Earth, Milky Way: punctum books, 2016. 104 pages. ISBN-13: 978-0-615-84556-2. DOI: 10.21983/P3.0147.1.00. OPEN-ACCESS e-book and $19.00 in print: paperbound/5 X 8 in.

This elegant volume exceeds Coetzee’s Lives of Animals, interweaving philosophical debate and narrative to expose the ways our interspecies relations index our larger relationship with life, with environments, and with ourselves. Ardea champions empathy and storytelling as our best hope for repairing these broken relationships with this earth, and with one another. It’s a Faustian tale, braided with allusions to Jewett’s A White Heron and Coleridge’s albatross. Placing the dying bird in our arms, Mathews leaves it up us — as readers and as environmental citizens — to finish the story.

~ Greta Gaard, author of The Nature of Home: Taking Root in a Place

If, as the fictional ecophilosopher Ardea speculates in this novella, it is indeed the case that it is only through stories that morality acquires emotional force, then we surely need more stories such as the one that (actual) ecophilosopher Freya Mathews narrates so compellingly here. Tapping deep into the mythopoetic wellspring of the Faust legend, Ardea conjures a contemporary counterpart to Goethe’s prototypical modern man. This is a Faust for the Anthropocene. His searing story opens a path of profound reconnection with the rest of life in a historical moment when so many lives, human and otherwise, are imperiled by the power- and profit-driven course of development initiated by his Goethean forbear. Revivifying the genre of moral-philosophical tale deployed, for example, by Voltaire in Candide, Mathews deftly engages the reader in intellectual reflection on ecological ethics and politics. At the same time, she draws them imaginatively and affectively into the ontopoetic journey traversed by her postmodern counter-Faust: a figure who will have to bargain, not with the loss of his soul, but rather with its discovery.

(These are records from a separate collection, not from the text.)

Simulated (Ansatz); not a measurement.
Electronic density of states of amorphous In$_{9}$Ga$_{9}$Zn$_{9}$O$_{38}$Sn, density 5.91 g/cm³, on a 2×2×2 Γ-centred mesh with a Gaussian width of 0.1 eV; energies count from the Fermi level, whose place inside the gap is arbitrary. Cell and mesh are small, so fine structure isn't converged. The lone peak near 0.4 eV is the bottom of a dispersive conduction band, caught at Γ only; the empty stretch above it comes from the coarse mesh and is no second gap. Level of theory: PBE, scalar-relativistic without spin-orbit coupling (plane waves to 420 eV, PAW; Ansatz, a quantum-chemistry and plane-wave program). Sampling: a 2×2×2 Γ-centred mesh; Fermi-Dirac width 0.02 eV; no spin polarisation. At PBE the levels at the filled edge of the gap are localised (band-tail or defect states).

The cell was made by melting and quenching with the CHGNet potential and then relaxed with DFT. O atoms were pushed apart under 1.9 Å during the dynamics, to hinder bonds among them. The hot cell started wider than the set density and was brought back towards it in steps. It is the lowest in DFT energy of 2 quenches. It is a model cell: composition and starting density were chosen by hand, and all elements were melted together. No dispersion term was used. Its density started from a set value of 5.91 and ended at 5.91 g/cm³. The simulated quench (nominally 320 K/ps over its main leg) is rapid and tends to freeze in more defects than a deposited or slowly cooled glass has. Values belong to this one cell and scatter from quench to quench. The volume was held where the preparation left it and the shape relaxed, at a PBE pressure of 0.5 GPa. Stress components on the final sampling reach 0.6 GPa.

~ Kate Rigby, author of Topographies of the Sacred: The Poetics of Place in European Romanticism and Dancing with Disaster: Environmental Histories, Narratives, and Ethics for Perilous Times

Ardea: A Philosophical Novella

What is soul? Can it be forfeited? Can it be traded away? If it can, what would ensue? What consequences would follow from loss of soul — for the individual, for society, for the earth?

In the early nineteenth century, Goethe’s hero, Faust, became a defining archetype of modernity, a harbinger of the existential possibilities and moral complexities of the modern condition. But today the dire consequences of the Faustian pact with the devil are becoming alarmingly visible. In light of this, how would Goethe’s arguably flawed drama play out in a 21st-century century setting? Would a contemporary Faust sign up to a demonic deal? Indeed what, in the wake of two hundred years of social and economic development, would be left for the devil to offer him? A contemporary Faust would already possess everything the original Faust in his ascetic cloister lacked — affluence and mobility; celebrity and worldly influence; access to information; religious choice; sexual freedom and the availability of women — though women, it must be noted, currently also partake of that same freedom. The only thing a present-day Faust would lack would be his soul. Would he miss it? Does soul even exist? If it does, it would of course be the one thing the devil could not bestow. So from what or whom could Faust retrieve it? What, in a word, would a contemporary Faust most deeply desire?

In pursuit of these questions, Ardea engages a familiar but possibly faulty archetype, that of Faust, with an unfamiliar one, that of the white heron, borrowed from a short story of the same name by nineteenth-century American author, Sarah Orne Jewett. In Jewett’s tale, a soul-pact of an entirely different kind from that entered into by Faust is proposed. It is a pact with the wild, a pledge of fealty, of non-forfeiture, that promises to redraw the violent psycho-sexual and psycho-spiritual patterns that have underpinned modernity. How would a present-day heir to the Faustian tradition, ingrained with the habit of entitlement but also burdened with the consequences of the old pact, respond to the new proposition?